SABMiller is the world's second-largest brewer by volume.
Mackay said in the group's annual report that as part of four key strategic growth drivers, the brewer was investing in developing strong and relevant brand portfolios within each market.
In Africa, it was increasingly using locally grown crops such as sorghum and cassava to produce affordable brands, he said in the report, whose release has coincided with a stable credit rating issued by Moody's.
Locally, analyst Mark Ansley, of Cadiz African Harvest Asset Management, said despite the key risk of competition from such companies as Heineken, SABMiller was still expected to become more competitive in terms of managing returnable bottles and bringing down the cost of producing its brands.

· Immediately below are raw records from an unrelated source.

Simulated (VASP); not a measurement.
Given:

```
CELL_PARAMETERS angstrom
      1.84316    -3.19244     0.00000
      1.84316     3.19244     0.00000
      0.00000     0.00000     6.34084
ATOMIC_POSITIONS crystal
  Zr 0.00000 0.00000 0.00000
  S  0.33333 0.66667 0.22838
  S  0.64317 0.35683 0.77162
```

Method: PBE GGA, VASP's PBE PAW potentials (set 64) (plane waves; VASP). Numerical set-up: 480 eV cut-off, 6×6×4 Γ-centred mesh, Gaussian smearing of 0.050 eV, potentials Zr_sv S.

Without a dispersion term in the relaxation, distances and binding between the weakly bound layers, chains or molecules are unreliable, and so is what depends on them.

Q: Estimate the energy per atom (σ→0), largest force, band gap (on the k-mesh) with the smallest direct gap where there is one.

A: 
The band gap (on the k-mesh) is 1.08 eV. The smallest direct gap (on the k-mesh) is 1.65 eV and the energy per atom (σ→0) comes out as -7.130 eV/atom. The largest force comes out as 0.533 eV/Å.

Moody's analyst Yasmina Serghini said in a note that among the group's key strengths were its vast distribution network and its diversified portfolio of beer brands and beverages, which helped it maintain its competitive advantage.
Mackay said the global downturn meant it was no longer business as usual. However, SABMiller's strategic focus based on its key growth planks would ensure that it would meet its revenue and growth targets in all the markets it operates, including SA.
He said other initiatives to grow the business were increasing the operational performance of each business unit and gaining maximum value from its global scale through skills transfer.
While the group had in the past not been forced to launch large scale, one-off, cost-cutting programmes, SABMiller was now responding to the economic challenges by keeping a much closer eye on costs. It would therefore not hesitate to slash costs where it made business sense, Mackay said.
“We are re-examining all capital expenditure and applying stringent criteria that reflect the risks and opportunities in each country. We have also restructured a number of our businesses, particularly in Latin America and Europe,” he said.
“In Africa, we are increasing the use of locally grown crops such as sorghum and cassava to produce affordable brands along the lines of the highly successful Eagle. In so doing, we are both capturing the trend from home-brewed beers to more aspirational commercial brands and providing economic opportunities for local farmers.
“In the quest for affordability, we are also introducing smaller bottle sizes, as with the Aguila brand in Colombia, and making draught beers more available in countries such as Mozambique and Botswana,” Mackay said.
Cadiz analyst Ansley said that despite competition and the economic slowdown, the brewer's local unit would be able to restore any erosion of its competitive margin by other players in the beer market.